In the run-up to the release of Star Wars: The Rise of Skywalker and the end of the Skywalker Saga, we will be taking a look back at all of the Saga films and re-evaluating them and their legacy as a whole.

Star Wars: Episode VII The Force Awakens

The Star Wars series has long sat in the strange catbird seat of being both the forerunner of the modern big-budget tent pole and nothing like them. As a mega-budget franchise with a giant global fan base, it produces a consumable for a large and varied audience and also feeds an extensive merchandising business.

As the work of a single artist with no corporate overlord or shareholders to appease, it was a singular vision of an auteur telling a specific story in a specific way. It was a dichotomy that, at its best, enhanced the blockbuster form by offering unexpected depth and artistry; at its worst, it became a schizophrenic attempt to appease two competing forces that couldn’t sustain themselves under pressure.

Then George Lucas sold the franchise to The Walt Disney Company, and the question became what Star Wars would be without its auteur. Would it continue to focus on expanding its world and mythology and taking risks in storytelling and aesthetics? Or would it move towards an easier-to-understand, crowd-pleasing endeavor in order to ensure its points don’t get lost within waves of experimentation?

Star Wars: Episode VII The Force Awakens - A Look Back

The jury is still out on what exactly the answer will be, but there are some hints from the series’ initial return. With a tremendous amount of money tied up in acquiring the series, any chance of negative fan reaction was pushed to nil or as close as possible.

Everything popular about the series was brought back – all the surviving popular characters, all the oft-mentioned aesthetic requirements for Star Wars to be Star Wars and was handed to J.J. Abrams, a competent craftsman of action-adventure entertainment who had been weaned on the series as a young man (along with at least half of Hollywood). The result is an extremely easy-to-watch piece of light entertainment which, despite moving the narrative into the future, is permanently backward-looking.

This begs the question, in a series that, from its earliest moments, has been about experimentation and boundary-pushing, can a film that roundly rejects both still be Star Wars? Seven films later, the question at the heart of A New Hope is still unanswered and maybe unanswerable – what is Star Wars?

Looking back at the previous films, it’s very clear that the push aesthetic and technological change has not just been about experimentation but also about maintaining the suspension of disbelief in an unreal world. Beyond just Lucas’ desire to see new and different things was an understanding that the world grows and changes as well, and a false world needs to replicate that reality if it’s going to sustain believability.

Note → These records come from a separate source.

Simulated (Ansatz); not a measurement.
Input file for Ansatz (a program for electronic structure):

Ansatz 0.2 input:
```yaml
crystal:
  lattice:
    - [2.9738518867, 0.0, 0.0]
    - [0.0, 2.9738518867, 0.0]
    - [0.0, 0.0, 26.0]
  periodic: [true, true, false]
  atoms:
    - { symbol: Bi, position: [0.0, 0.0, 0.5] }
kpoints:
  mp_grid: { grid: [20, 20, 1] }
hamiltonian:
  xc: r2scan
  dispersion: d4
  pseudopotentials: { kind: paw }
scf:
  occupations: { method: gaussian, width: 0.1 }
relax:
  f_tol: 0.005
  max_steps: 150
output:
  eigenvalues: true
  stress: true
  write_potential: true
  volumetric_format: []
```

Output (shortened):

The cars we drive have changed radically over 30 years, and the planes that fly overhead and the clothes we wear have all changed notably over the decades. Making the Star Wars universe do the same enhanced the reality it was trying to create by replicating our own experience with life. It is, again, the logical end result of the ‘used universe’ philosophy, the essential component of Star Wars’ mise en scène.

An argument can be made that Star Wars doesn’t need any of that, that all it needs is an emotional connection between the characters and the audience, and the rest is window dressing at best and a distraction at worst. But if all of that work, all of the experimentation and push against repetition, was an inherent part of the series before, what do you have when it is removed?

You have interesting characters, at least for a while. The series, and the original films in particular, are full of iconic characters (a skill Lucas doesn’t get enough credit for), and most of them make a return, particularly in this first sequel trilogy installment. Still, Daisy Ridley’s Rey and John Boyega’s Finn can stand toe toe-to-toe with anyone from the other films, and sequences featuring just the two of them fly through in a mad rush, replicating the series at its best.

The key word is replicating. The plot of The Force Awakens is nearly identical to A New Hope, even losing track of its inciting MacGuffin (a map to the missing Luke Skywalker) halfway through the film to focus on plot elements even more reminiscent of A New Hope. Vehicle, character, and costume designs are tweaked but left mostly unchanged, as are plot elements and characterization.

This can work. The James Bond series, controlled by a single family but certainly with very commercial goals in mind, is proof of that. Though they’ve had their ups and downs over the years (though those are considered to be changes frequently), they have remained fairly consistent over 50 years. They do so mostly by sticking to an easy-to-follow formula honed from decades of making the same films over and over and corresponding audience responses. It doesn’t offer much chance for artistry or experimentation but also keeps a series from landing in the pitfalls that kind of discursions can create.

It would be easy to say that’s enough, and no one could fault anyone who did. But Star Wars became what it is precisely by not doing that when it would have been easy to do so. Changing course to focus on the past is, in many ways, the antithesis of what the saga has been (something The Last Jedi will actively point out).

Eventually, the legacy characters themselves are returned to not only take the focus from the new characters but also revert to their previous forms, undoing any growth from previous chapters while simultaneously focusing on the current plot, leaving the retreat unexplained. The only thing that has changed is their reception from other characters as they stop being treated as real people and start being viewed in their context as famous characters from popular films.

The choice to make icons of characters and stories (which is very different from having them organically become so) freezes them in place, unable to be changed. Worse, it requires everything around them to be reorganized to fit the point they are frozen at, whether it matches the current context or not. If the form is a function, then the function forms; wanting the story to only look a certain way means wanting the elements of the story to only play out a certain way.

If the height of the story was reached with underdog rebels fighting Stormtroopers, that becomes repeated ad nauseam, and the larger plot is twisted to make it work or ignored in favor of the rush of the moment. None of which, at a conceptual core, were ideas that had been part of Star Wars before The Force Awakens. In that sense, at least, Episode VII is different from everything that came before it.

But it’s awfully fun, so who cares? Looking at a subject critically means assuming from the top that something can be fun but not good, just as it can be good but not fun. It’s a strange idea for a blockbuster series whose primary goal is to be fun, but there it is. No one can deny The Force Awakens isn’t fun, but at what price?

The Force Awakens is what the series never was before… empty comfort food. It doesn’t really do anything wrong, but that is not the same as doing everything right.